On one occasion, when the NNDP threatened to use thugs to disrupt Okpara’s solidarity visit to his brother, Awolowo in Ibadan on June 3, 1964, he remained undeterred. He did visit Ibadan, where he encouraged Awolowo, his wife HID, and his supporters amidst their travails. His famous handshake with Awolowo and the political chants by the Awoists and Zikists are eternal symbols of Nigerian political history.
Okpara later declared to the crowd, “for more than a decade, the imperialists, the reactionaries and the neo-colonialists ‘had succeeded in driving a knotty wedge between the NCNC and the Action Group.
“Both the NCNC and the Action Group have fought on different planes to achieve our national independence, we must now come together to build a prosperous nation where oppression would be unknown.”
When he travelled back to the East, he said, “In the end, I did go to the West and was very well received by the people of western Nigeria, thanks to the vigilance of the police who foiled all attempts to disrupt the tour and even do us harm.”
When the NNDP/NPC alliance incarcerated Awo following treason charges, Zik insisted he be transferred to the Eastern Region for his safety. He was eventually kept in the Calabar Prison. Indeed, when facts about the bloody coup of 1966 emerged, which was allegedly done by young military officers, mainly of Igbo extraction, it was found that they had a stated objective to make Awolowo Prime Minister because of their belief in his leadership qualities.
Fast-forward to M.K.O. Abiola’s election victory and its nullification in 1993. Many Igbo sons and daughters fought for Abiola and paid the price in the struggle. Apart from hundreds of souls who were killed in the crossfire of the pro-democratic agitation and road crashes, Igbo sons like Ebitu Ukiwe, Ndubuisi Kanu, Arthur Nwankwo, Olisa Agbakoba Chima Ubani, Emma Ezeazu, to name but a few, were harassed either with detention or other forms of abuses by the military during the crisis.
When democracy returned to Nigeria in 1999, it is on record that two Igbo sons conceded their seats for the greater national interest of producing a president from the western part of Nigeria. Dr Alex Ekwueme, who led the G-34 that transformed to the PDP, and Dr Ogbonnaya, who won the nomination of the All People’s Party (APP) as the presidential candidate. The former produced Olusegun Obasanjo as the PDP candidate, who the Igbo voted for to eventually become the president, while the latter produced Olu Falae as the APP/AD candidate.
It is the truth that Awolowo’s perceived role in the Nigeria-Biafra war caused serious disaffection among the Igbo due the impoverishment and mass deaths suffered by Igbos, the entire picture of the Igbo-Yoruba political relationship has not been all gloom and doom.

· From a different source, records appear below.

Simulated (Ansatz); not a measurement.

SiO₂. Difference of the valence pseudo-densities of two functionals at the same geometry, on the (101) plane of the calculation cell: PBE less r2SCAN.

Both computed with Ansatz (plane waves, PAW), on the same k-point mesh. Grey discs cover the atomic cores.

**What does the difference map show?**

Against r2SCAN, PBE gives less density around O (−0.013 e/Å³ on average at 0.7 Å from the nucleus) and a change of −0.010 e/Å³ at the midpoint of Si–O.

It is in this light that the principled action of the foremost pan-Yoruba organization, the Afenifere in galvanizing other socio-cultural organisations in Nigeria to insist that the South East be allowed to produce the president of Nigeria in the 2023 general elections is salutary and healing. It puts a lie to any perceived Igbo-Yoruba animosity and imbues the hope that indeed, Nigeria is salvageable.